The reason we haven't actually bought a snow shovel for two years, despite our old shovel being amazingly short -- I have to bend nearly double to use it -- and amazingly bent and old is because who buys a snow shovel? The only time I think about needing a snow shovel is when I have to actually go shovel snow. I wake up in the morning, and see that the driveway is covered in snow, and so I have to go shovel it out, and I get ready and go outside with my iPod set to some song that'll help me get in a good mood for shoveling, a song like "Lucky Seven Sampson" from Schoolhouse Rock, and I see the old crummy shovel and I think "I should get a new shovel," but there's two problems with that thought. First, if I go buy a shovel right now, when it's snowing, I'll get ripped off.

I firmly believe that. Having been raised by my parents, I am always on the alert for people who are ripping me off by taking advantage of me, and I am thoroughly convinced that "ripping people off by taking advantage of them" is what the American economy is based on. That's how they get you is a mantra in my family -- whatever it is you think you're getting in a good deal is how they get you and you're getting ripped off. And the easiest way to get ripped off is to buy something when you need it. In my mind, the world is made up of merchants sitting around their stores with barrels full of snow shovels all selling for $1.00 or so, until the snow starts falling. The minute the first snowflake tumbles down, the merchants run and scratch out the "$1.00" and write over it, in magic marker, "$One hundred dollars! Sucker!" Because they know, see, that we'll all be driving to get a snow shovel right then and there, so they can make a quick buck.

So going to get a shovel right when it's snowing is a sucker move, but there's also a more practical problem, in that I can't go get the shovel until I shovel the driveway so I can get the car out and back in, and once I do that, I don't need the shovel anymore. Because who knows if it's even going to snow again this year, and if it doesn't snow again this year, then I've just wasted money on a snow shovel, haven't I? I don't have money to just throw around.

And you may think that's crazy, that of course it's going to snow again in January or February or March in Wisconsin, and you'd maybe be right but last summer I mowed the lawn in June and ran out of gas with just a foot or so left, and I should have gone and gotten more gas in the mower but then my grass didn't even grow enough the rest of the year to need mowing -- probably because it was battered down from all the hickory nuts falling on it -- so who's crazy now? Not me -- I saved a buck on lawnmower gas.

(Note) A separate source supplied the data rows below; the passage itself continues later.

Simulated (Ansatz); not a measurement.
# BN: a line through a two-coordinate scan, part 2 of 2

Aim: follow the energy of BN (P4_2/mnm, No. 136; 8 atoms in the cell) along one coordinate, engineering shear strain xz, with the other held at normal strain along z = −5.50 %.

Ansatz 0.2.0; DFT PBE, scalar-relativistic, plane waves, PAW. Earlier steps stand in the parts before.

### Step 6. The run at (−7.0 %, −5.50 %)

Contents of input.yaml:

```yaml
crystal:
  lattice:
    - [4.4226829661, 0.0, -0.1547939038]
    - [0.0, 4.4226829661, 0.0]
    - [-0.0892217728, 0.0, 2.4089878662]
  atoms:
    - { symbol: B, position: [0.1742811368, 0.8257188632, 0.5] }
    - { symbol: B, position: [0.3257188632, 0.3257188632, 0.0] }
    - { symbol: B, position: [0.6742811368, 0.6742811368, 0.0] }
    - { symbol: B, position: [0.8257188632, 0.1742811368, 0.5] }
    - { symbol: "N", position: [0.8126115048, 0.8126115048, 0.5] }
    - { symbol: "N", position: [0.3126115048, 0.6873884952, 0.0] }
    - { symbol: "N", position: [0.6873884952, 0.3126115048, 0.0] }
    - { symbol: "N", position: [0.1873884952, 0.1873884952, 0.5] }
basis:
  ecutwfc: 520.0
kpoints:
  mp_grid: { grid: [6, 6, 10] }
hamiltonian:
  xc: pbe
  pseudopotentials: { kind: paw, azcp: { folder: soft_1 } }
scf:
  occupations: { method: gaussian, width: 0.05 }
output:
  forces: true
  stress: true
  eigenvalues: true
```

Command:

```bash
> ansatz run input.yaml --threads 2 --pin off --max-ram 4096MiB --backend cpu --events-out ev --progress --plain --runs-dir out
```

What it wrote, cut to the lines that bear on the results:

But after shoveling Sunday morning, I decided that we were going to go get a shovel, after all, because even "Lucky Seven Sampson" couldn't keep my back from hurting after shoveling, so I broke down and bought a shovel even though I didn't need it right then and there, and I probablywon't need it all this year, making it a waste of money, and I hate wasting money, which is why I had to have the boys go out in the yard yesterday: having invested nearly $100 in snowpants and boots, only to have our "traditional" sledding day cancelled because of the very nontraditional rain we got on Saturday, I now had two sets of snowpants and two sets of boots without a purpose, and I was not going to waste my money on them.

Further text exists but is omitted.